Speaker: Lisa Zhang
Affiliation: Alcatel-Lucent Bell Labs
Title: Analysis of k-Anonymity Algorithms for Streaming Location Data
We propose and analyze algorithms to achieve k-anonymity for streaming location data. We consider a framework motivated by European Union privacy requirements, in which location information arrives online into a buffer of fixed size m. Whenever the buffer fills, some data must move to permanent storage in a k-anonymized fashion. This notion of anonymity refers to recording a coarse common region containing at least k points instead of separate exact locations. One primary goal is to minimize the recorded region size so that the anonymized location data is as accurate as possible.

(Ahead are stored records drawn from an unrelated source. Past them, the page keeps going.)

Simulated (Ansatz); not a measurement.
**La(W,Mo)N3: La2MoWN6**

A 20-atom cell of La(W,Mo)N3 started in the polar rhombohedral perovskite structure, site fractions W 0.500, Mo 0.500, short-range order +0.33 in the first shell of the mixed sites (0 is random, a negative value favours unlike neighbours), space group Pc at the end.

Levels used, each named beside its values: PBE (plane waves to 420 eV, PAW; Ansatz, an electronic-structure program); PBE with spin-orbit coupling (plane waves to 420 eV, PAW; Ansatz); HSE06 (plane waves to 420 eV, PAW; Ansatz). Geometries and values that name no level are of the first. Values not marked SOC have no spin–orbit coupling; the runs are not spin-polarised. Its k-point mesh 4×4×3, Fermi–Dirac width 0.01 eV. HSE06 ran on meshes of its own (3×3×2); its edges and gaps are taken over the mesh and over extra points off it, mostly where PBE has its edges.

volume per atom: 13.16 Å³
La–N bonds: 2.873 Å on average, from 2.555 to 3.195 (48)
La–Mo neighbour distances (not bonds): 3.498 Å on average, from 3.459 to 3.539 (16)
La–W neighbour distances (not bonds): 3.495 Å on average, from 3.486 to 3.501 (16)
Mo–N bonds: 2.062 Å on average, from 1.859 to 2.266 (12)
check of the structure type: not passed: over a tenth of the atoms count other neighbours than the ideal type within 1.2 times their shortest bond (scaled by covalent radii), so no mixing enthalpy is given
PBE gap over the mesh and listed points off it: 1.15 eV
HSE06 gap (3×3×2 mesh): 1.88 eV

We observe that under competitive analysis, any online algorithm can be arbitrarily bad in terms of the recorded region size. We therefore assume a more benign model in which the location distribution is known. For a uniform distribution, we analyze a simple, natural algorithm that partitions the space into m/k identical regions to ensure k-anonymity, and picks the region with the largest occupancy whenever the buffer fills. Our detailed analysis shows
that the largest occupancy converges to 2k. This implies, perhaps somewhat unintuitively, that it is sufficient to achieve k-anonymity by partitioning space into $2m/k$ regions, which reduces and thereby improves the recorded region size by a factor of 2. We also present an almost matching lower bound of 2m/k. Finally, we discuss generalizations to nonuniform distributions by partitioning the space to match the given distribution.